Amsterdam Power Exchange chief executive Bert van Ouden said in a statement that the acquisition will help boost synergies between the Netherlands and UK markets, as well as giving the Dutch exchange increased branding capabilities. Both exchanges had previously been known as APX.
“The clarity of the trademark issue is good for both companies and the market,” said van Ouden. “And the UK market has a lot of potential. The international approach means we can provide our participants with a wider range of products and services.
“We will continue to support APX UK’s existing services while also looking to introduce new services in response to the needs in the market,” he added.

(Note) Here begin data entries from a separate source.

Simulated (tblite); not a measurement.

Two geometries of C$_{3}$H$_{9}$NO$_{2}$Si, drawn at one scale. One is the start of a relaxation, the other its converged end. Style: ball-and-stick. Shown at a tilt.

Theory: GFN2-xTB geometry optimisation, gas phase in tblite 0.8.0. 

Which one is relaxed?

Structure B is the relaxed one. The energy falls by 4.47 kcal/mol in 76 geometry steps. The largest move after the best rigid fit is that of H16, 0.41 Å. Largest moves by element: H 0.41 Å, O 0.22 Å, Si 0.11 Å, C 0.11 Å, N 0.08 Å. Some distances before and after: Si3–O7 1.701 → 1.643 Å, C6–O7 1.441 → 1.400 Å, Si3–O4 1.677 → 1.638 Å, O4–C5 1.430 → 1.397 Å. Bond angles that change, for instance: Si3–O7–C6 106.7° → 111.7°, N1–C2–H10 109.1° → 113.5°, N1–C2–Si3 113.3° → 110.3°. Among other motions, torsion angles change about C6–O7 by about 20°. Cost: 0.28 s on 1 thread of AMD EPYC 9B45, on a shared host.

The Amsterdam Power Exchange operates an electronic platform for day-ahead power trading in the Dutch market. The exchange says it has over 40 participants trading an average of 38,600 megawatt hours (MWh), or about 15% of net power consumption in the country, on a daily basis. But the exchange is facing pressure from the much larger German-based European Energy Exchange (EEX), which aims to become the leading European-wide exchange. EEX traded a total volume of 150 terawatt hours (TWh) in 2002, compared to APX’s 14.12 TWh
APX UK has operated a spot market for power since the introduction of the new electricity trading arrangements in March 2001, and currently has 25 participants. Parent company Automated Power Exchange, which is based in Santa Clara, California, says it now intends to focus on its US business.
“This transaction will allow Automated Power Exchange to focus on its North American core business of providing scheduling and settlement service for power and natural gas,” said chief executive John Yurkanin.